Fosse/Verdon: Michelle Williams and Sam Rockwell on why creating new FX series was ‘next level of difficulty’

Michelle Williams as Gwen Verdon and Sam Rockwell as Bob Fosse in Fosse/Verdon
Michelle Williams as Gwen Verdon and Sam Rockwell as Bob Fosse in Fosse/Verdon. Pic credit: Pari Dukovic/FX

With his work on such Broadway shows as Pippin and Chicago, Bob Fosse made his name in 1960s and ‘70s New York as perhaps America’s most influential director/choreographer.  

But today at the TV Critics’ Association Winter Press Tour in Pasadena, FX unveiled its new eight-episode series Fosse/Verdon (premiering Tuesday, April 9), showing how many of the works and movements we’ve come to see as iconic arose from Fosse’s collaboration with his leading lady, wife and overall muse, Gwen Verdon.

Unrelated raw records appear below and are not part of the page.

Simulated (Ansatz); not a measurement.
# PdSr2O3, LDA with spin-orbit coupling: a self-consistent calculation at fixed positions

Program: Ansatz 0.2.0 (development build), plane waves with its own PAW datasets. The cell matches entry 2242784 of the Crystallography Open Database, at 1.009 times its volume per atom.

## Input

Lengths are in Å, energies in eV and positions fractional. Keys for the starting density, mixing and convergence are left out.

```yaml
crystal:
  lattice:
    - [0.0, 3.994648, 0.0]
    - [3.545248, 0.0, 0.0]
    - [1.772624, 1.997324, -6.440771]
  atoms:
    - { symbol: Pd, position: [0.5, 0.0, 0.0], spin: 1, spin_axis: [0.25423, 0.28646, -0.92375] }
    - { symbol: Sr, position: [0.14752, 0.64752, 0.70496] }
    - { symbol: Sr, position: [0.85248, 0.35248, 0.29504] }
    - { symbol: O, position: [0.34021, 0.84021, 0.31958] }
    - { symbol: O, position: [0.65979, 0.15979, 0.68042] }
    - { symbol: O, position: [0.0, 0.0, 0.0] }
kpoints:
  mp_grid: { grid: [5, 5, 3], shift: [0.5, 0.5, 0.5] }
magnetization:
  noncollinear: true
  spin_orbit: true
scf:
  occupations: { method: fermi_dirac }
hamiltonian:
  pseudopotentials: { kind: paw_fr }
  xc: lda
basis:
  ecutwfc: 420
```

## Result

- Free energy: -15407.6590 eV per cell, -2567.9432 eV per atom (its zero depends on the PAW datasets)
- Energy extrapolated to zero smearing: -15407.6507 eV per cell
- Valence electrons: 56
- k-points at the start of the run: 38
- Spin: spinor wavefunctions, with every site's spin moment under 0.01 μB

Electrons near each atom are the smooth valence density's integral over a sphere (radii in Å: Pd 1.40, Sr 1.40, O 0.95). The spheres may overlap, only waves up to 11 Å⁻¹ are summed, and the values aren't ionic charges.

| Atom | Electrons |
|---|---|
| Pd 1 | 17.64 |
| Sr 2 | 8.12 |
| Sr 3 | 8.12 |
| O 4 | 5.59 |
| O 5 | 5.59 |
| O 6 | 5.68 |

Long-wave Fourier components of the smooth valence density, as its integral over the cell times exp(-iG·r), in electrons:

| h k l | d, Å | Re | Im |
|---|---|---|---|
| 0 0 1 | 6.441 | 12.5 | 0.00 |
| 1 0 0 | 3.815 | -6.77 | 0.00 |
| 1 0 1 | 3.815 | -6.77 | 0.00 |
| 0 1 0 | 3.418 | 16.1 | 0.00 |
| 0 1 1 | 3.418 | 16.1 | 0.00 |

“There was nothing she couldn’t do, and made it look incredibly effortless,” explains Michelle Williams, who stars as Verdon opposite current Oscar nominee Sam Rockwell as Fosse. 

A dance teacher as well, Verdon at one time taught her fellow A-list stars, including Marilyn Monroe who, Williams says, once quipped, “If Gwen Verdon can’t teach you to dance, you’re rhythm bankrupt with two left feet.” 

Rockwell says that although he and Williams didn’t have formal dance training, they’ve both had enough recent experience that “Michelle and I can hoof.  We’re movers.”  Movers, he notes, who are vastly aided by the series’ choreographers, Andy Blankenbuehler and Susan Misner. 

As Williams adds, what she already knew about dance was helpful, but when recreating Fosse and Verdon down to the minute detail, “this is the next level of difficulty.”

Based on Sam Wasson’s 2014 book Fosse, and adapted by Steven Levenson, Fosse/Verdon depicts not only its two title characters — Verdon died in 2000, and Fosse in 1987, in Verdon’s arms, in Washington, DC en route to the opening night of a revival of Sweet Charity — but also such living legends as Sweet Charity star Shirley MacLaine; Liza Minnelli, who won an Oscar for Fosse’s film version of Cabaret in 1972; and Fosse’s longtime companion and muse, the actress/dancer Ann Reinking, who appeared in his acclaimed semi-autobiographical film All That Jazz. 

(Another real-life figure, Fosse and Verdon’s daughter Nicole, calls All That Jazz a “whitewashed” version of her father’s story.  She serves here as a producer, and brought with her not only archival research material but introductions to dancers with whom Fosse had worked.) 

But even after the recent lawsuit brought by the 102-year-old actress Olivia de Havilland over her depiction in FX’s Feud: Bette and Joan, Fosse/Verdon’s producers don’t expect any problems with the portrayals.  None of the actresses has yet seen the show, but producer Thomas Kail expects them to be pleased.  “We were careful to capture their essential characteristics,” he notes, “and not [resort to] mimicry.”

The show will feature faithful recreations of Fosse’s now-iconic movements — but it’s not all about Fosse’s moves on-stage.  The show also explores Fosse’s philandering, high-flying nature and the cost it took on his marriage to Verdon — in ways that the now-grown Nicole, remembering being a kid at certain rocky moments, can fill in what was happening around her and say “Now that all makes sense!” Despite the sacrifices and the toll their careers took on their marriage, Fosse and Verdon never officially divorced, and continued to be drawn together until the end of Fosse’s life.

Kail says that he and Rockwell had long been looking for a project to work on together, and he was struck by the possibilities when he was sent Wasson’s book back in August of 2016.  As luck would have it, Kail ran into Rockwell in a hotel lobby a few days later, and asked the actor to breakfast. Rockwell said his dream would be something set in 1960s and ‘70s New York, and so when Kail said “a TV show based on Bob Fo-“, the actor said yes before Kail could finish the word.

During an earlier interview about FX’s programming, the network president, John Landgraf, had noted how the theme of Feud: Bette and Joan had been how women have long been given so few opportunities, and then pitted against each other to claim them. 

And so now, as we explore that problem in the recent past in our own evolving era, Fosse/Verdon is not only “a fascinating, classic lifelong Hollywood love story,” but it also “reclaims Gwen Verdon’s place in the genius of that creative output. And now is a really good time to reclaim that.”

Fosse/Verdon premieres April 9 on FX.